I JUST FARTED!
We know... we can smell it!
sick bastards! that is why i love this place. we are all alike.
I used to work with this chick that I couldn't stand. One day I was talking with another guy right by the opening of her cube and as the conversation ended I let out a silent bud deadly right into her cube. I then walked away as the president of the company came up and started talking to her. I had to go outside because I was laughing so hard and didn't want to give myself up.
I used to work with this chick that I couldn't stand. One day I was talking with another guy right by the opening of her cube and as the conversation ended I let out a silent bud deadly right into her cube. I then walked away as the president of the company came up and started talking to her. I had to go outside because I was laughing so hard and didn't want to give myself up.
Tyler you're killing me with this thread..........
I used to work with this chick that I couldn't stand. One day I was talking with another guy right by the opening of her cube and as the conversation ended I let out a silent bud deadly right into her cube. I then walked away as the president of the company came up and started talking to her. I had to go outside because I was laughing so hard and didn't want to give myself up.
Tyler, that almost sounds like a timmj.....
Back when I did PC support, I was in this beautiful girl's cube to replace a monitor for her and as I reached across her desk to move this monstrous 20" monitor, (before flat screens), as soon as I began to lift... you guessed it, very loud and DEADLY!

It was bad enough that it happened in front of this beautiful girl, but to make things even worse, it looked like a prairie dog village with all the heads popping up from all the surrounding cubes!
For about a year I had a personal trainer at the gym. I was doing core holds, which is an ab exercise where you hold your body like you're doing a push up, but you are on your elbows. Well, you're supposed to hold it for about a minute though, I didn't quite make it that long. About 30 seconds into the exercise I let one rip. I just started busting up and couldn't stop laughing. I think the 10 people around us started laughing also.
Then my trainer also starts talking about how it happens all the time, but that I'm the first one to ever acknowledge that I farted. He said they all just pretend that it doesn't happen. I think I got a better ab workout from laughing.

This is a subject that could go on for ever! This guy at work, who I share a cube "room" with, has gone to the point of getting those plug in air fresheners due to my ability to "clear the air".
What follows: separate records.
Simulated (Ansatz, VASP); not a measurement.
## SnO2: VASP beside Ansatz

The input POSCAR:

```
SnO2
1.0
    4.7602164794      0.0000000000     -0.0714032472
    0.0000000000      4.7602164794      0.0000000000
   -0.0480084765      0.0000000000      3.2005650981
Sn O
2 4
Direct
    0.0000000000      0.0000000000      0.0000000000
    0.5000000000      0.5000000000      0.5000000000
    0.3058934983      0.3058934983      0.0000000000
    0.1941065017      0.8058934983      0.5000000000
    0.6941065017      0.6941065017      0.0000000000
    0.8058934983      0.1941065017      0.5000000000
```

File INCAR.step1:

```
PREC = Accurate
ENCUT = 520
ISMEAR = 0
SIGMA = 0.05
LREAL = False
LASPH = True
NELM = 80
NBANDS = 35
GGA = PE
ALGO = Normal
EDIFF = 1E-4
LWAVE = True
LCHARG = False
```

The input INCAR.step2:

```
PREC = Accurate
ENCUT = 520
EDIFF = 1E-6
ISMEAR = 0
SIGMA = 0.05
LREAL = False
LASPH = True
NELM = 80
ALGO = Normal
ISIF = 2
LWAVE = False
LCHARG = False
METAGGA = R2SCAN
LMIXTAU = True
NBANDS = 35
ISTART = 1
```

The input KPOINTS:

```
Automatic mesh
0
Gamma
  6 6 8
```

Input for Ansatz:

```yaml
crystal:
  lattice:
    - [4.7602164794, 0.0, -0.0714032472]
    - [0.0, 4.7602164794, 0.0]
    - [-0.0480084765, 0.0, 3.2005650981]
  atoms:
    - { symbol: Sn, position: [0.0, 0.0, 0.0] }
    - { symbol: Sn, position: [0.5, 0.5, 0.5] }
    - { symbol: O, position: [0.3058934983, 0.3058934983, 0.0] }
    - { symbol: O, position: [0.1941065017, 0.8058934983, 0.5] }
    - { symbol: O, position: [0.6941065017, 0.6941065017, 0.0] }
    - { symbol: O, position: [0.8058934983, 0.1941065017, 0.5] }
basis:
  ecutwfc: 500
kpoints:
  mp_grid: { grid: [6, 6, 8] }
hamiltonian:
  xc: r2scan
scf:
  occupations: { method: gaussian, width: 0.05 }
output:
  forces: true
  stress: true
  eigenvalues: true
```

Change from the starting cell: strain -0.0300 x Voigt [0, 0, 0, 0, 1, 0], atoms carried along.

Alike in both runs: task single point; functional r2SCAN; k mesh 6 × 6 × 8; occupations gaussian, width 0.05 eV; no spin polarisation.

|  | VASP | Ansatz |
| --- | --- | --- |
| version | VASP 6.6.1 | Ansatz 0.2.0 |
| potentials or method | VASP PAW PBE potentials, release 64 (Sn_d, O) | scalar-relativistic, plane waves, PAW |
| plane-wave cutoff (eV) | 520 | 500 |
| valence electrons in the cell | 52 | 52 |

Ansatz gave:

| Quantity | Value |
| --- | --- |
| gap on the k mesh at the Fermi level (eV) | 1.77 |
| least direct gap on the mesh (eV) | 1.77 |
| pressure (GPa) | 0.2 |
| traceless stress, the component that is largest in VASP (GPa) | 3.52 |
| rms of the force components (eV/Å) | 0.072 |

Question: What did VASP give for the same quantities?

This whole subject is suppose to be a natural occurance that every human being experiences, but I think I've either taken it to a new level (Darwinian) or it's a precursor of things to come (rotting meat, etc.).
To make matters worse, I have very limited olfactory capability (I can't smell sh*t- literally) so I have to try to be sensitive enough and use a sixth sense and know when when I've created an invisible cloud that's about to gag a magot.
My wife has gone to the point of getting me a large candle to light up when I'm on the computer, so my creations don't take on a life of their own
Since this thread has me in the mood, that and last nights Mexican food... I think I'll go do a little "crop dusting"!